Nuclear

Nuclear Plant Shut Down Due to Jellyfish

O3Courtesy: OKG

At noon on Sunday, Sept. 29, 2013, Oskarshamn Unit 3 (O3) was manually shut down due to a large amount of jellyfish present at the cooling water intake.

Operations management chose to disconnect the facility from the grid as a preventive safety measure rather than risk an automatic shutdown due to insufficient cooling in the condenser. The function of the cooling water in the condenser is to condense the steam exhausted from the turbine generator so that it can be pumped back into the reactor vessel. The cooling water in the condenser has no direct contact with the cooling water in the reactor vessel, but it does act as the heat sink for the reactor coolant.

O3 is a 1,400-MW nuclear plant located 30 kilometers north of the town of Oskarshamn on Sweden’s east coast. The Oskarshamn facility includes three units, which are owned and operated by OKG. Together the plants account for 10% of the total electricity generation in Sweden. The 473-MW O1 was commissioned in 1972 and was Sweden’s first commercial nuclear power unit. The 638-MW O2 began operation in 1974. O3 was put into commercial operation in 1985 and is the world’s largest boiling water reactor.

O3 has suffered recurrent operational disturbances over the last several weeks due to a number of separate independent failures in the facility. On Sept. 1, a control valve in the conventional turbine system caused a shutdown of the plant. This was followed by problems with another control valve in the turbine plant and a failure in the protective equipment for the facility’s transformers. In connection with a disturbance in the internal power supply system that occurred on Sept. 10, a leakage of cooling water was detected in the generator at O3. The leakage was repaired and the facility began supplying electricity to the grid again on Wednesday, Sept. 25. Now the problem with jellyfish has forced the plant offline again.

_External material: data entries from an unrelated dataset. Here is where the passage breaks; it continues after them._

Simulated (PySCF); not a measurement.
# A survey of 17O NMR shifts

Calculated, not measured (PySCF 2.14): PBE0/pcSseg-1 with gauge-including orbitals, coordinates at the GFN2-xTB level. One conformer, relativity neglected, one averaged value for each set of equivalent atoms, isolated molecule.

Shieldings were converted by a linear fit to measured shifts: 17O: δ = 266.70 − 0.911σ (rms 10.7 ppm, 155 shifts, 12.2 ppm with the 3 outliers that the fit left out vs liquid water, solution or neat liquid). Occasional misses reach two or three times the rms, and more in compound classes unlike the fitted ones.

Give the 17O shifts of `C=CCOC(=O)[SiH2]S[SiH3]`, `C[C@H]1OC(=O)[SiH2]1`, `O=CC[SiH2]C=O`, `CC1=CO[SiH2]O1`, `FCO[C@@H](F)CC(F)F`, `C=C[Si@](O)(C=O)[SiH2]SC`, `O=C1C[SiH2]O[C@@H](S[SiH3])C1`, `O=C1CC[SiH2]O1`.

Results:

The company reported that the entire O3 organization has done a very good job dealing with the issues. The fact is that O3 had been operating very reliably throughout 2013 until the recent struggles. It was within about one month of generating more electricity than ever before during a single calendar year. The trouble arose at a most inopportune time as a new winter season approaches, bringing increased energy consumption. Nuclear power is an important component of Sweden’s electricity system and helps maintain stability throughout the grid.

Of course, problems with condenser fouling are not isolated to the plants in Sweden. POWER has reported previously on problems at plants in Scotland and Israel, and issues with jellyfish have been witnessed at plants in Japan and many other countries. Many plants throughout the United States face fouling issues caused by fish and other aquatic life too.